Steve Gunn enjoys to do things his own way. The New York guitarist has taken an idiosyncratic approach to his own musical career, which has in turn taken him in some unusual directions. Like a lot of kids, Gunn grew up a punk fan and did time in a number of hardcore bands in his hometown of Philadelphia. He soon developed a love for guitar, but instead of hewing to the three-chords-and-the-truth model of punk rock, Gunn gravitated towards more free-form playing. He befriended the late Jack Rose, a guitarist who showed him the true possibilities of the instrument through his own intensive acoustic guitar instrumentals.
Over the past fifteen years, Gunn has stayed out of the mainstream, but he’s maintained a prolific and diverse style. He’s collaborated with dozens of musicians, including a current stint with Kurt Vile & the Violators, and his work spans the full gamut of the guitar: psychedelia, country, folk, blues, jazz, even Indian raga. When he’s on his own, Gunn has kept his own voice out of his recordings, choosing to let his fluid guitar-playing do the talking.

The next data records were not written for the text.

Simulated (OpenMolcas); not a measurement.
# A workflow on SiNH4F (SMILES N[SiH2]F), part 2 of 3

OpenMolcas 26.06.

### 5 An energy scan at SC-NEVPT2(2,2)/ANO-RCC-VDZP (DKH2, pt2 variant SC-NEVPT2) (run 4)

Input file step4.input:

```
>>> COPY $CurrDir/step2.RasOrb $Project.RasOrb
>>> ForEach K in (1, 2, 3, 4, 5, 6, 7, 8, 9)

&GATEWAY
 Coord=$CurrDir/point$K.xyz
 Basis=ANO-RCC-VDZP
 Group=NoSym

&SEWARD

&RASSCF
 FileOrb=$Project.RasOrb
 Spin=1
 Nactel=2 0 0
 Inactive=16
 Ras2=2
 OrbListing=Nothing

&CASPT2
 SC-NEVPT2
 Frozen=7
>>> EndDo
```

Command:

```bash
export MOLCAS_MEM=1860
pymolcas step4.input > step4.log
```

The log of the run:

But that’s not the case with Time Off. Amassed over the course of literal time off that Gunn had between other obligations, the new solo album finds him putting words to his guitar vamping. Drummer John Truscinski and bassist Justin Tripp provide the perfect foundation for Gunn, and things are kept pretty simple. Songs like “Water Wheel” unfold at a relaxed pace, settling into an instrumental groove before Gunn adds his laconic voice. It all sounds so effortless, but just beneath surface is an artist who’s worked hard to sound this good.